The eagerly awaited Top 100, rankings compiled by the British magazine ArtReview and the German magazine Monopol, have been published. These rankings offer a list of the most powerful and influential personalities in the art world for 2022.

The tendency to extend the rankings to movements, ideas and ‘immaterial entities’ has in the past editions rewarded movements such as Black Lives Matter and #MeToo or the ‘immaterial entity’ Erc-721, token of the Ethereum network. For 2022, the Indonesian art collective ruangrupa, curators of Documenta 15 (ranked 1st on ArtReview and 2nd on Monopol) and Cecilia Alemani (ranked 2nd on ArtReview and 4th on Monopol), curator of the Venice Biennale 2022, reach the podium. Also interesting is the presence in the rankings of the Unions, the workers’ unions and their struggles for art workers, in 3rd place on Art Review.

THE RUANGRUPA COLLECTIVE

Founded in 2000 in Jakarta, the ruangrupa collective was the first collective from Asia to curate Documenta, the five-year Kassel exhibition now in its 15th year. And it was precisely from the German city that the project envisioned by ruangrupa questioned the nature, meaning and role of art in contemporary society, calling together groups, associations, artists and activists to work on the concept of “lumbung”, an Indonesian term that identifies the place where the surplus rice harvest is stored, to share fortunes and misfortunes with the entire community without leaving anyone behind.

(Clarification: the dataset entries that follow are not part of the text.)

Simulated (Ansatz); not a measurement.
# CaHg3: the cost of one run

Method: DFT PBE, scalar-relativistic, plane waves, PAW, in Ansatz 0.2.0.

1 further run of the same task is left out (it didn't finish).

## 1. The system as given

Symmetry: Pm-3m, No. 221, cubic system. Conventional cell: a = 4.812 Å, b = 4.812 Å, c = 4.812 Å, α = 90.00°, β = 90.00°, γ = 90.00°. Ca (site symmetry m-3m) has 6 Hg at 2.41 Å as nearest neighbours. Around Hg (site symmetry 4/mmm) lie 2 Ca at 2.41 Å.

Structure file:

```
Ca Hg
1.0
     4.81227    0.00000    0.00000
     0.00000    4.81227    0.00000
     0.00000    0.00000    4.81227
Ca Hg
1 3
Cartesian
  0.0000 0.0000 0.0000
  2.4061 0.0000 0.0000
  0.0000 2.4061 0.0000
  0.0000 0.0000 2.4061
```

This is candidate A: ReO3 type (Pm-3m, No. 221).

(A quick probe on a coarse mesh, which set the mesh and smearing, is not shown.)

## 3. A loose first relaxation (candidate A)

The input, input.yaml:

Although the collective’s curatorial work has received harsh criticism, it is also true, at least according to Monopol, that their work has catalysed collective attention and media discussion as never before. Moreover, for the first time ever, the Documenta exhibition was curated by a group of artists and not by a professional curator: the choice of ruangrupa, and their recognition in the rankings, thus testifies to a complex interpretation of power, which lies not only in established hierarchies but also in the imagination and definition of divergent and non-traditional trajectories, which rekindle the spotlight on the social and political function of art.

CECILIA ALEMANI

Also on the podium was Italian curator Cecilia Alemani with her 59th Venice Biennale ‘The Milk of Dreams’, an edition that achieved the highest attendance ever recorded at the major international event. With a crowd of visitors from all over the world, the Alemani-led Biennale rewarded a vision of art aimed at expanding the canon of artistic research even to underestimated projects, excluded from an ‘elitist’ art history that had hitherto favoured a more traditional and westernising approach, also by involving more female artists and non-binary subjectivities.

UNIONS

The claims of the associations of female and male art workers do not go unmentioned: on the third step of the podium at Monopol are the Unions and the battles opened all over the world to demand decent conditions and full rights for workers in the sector. A sector, that of the arts, which seems to be experiencing a tear in that apparent, and in reality schizophrenic, balance between top positions, income and the current poverty that often also affects workers, who are paid but underpaid or lack the minimum protection.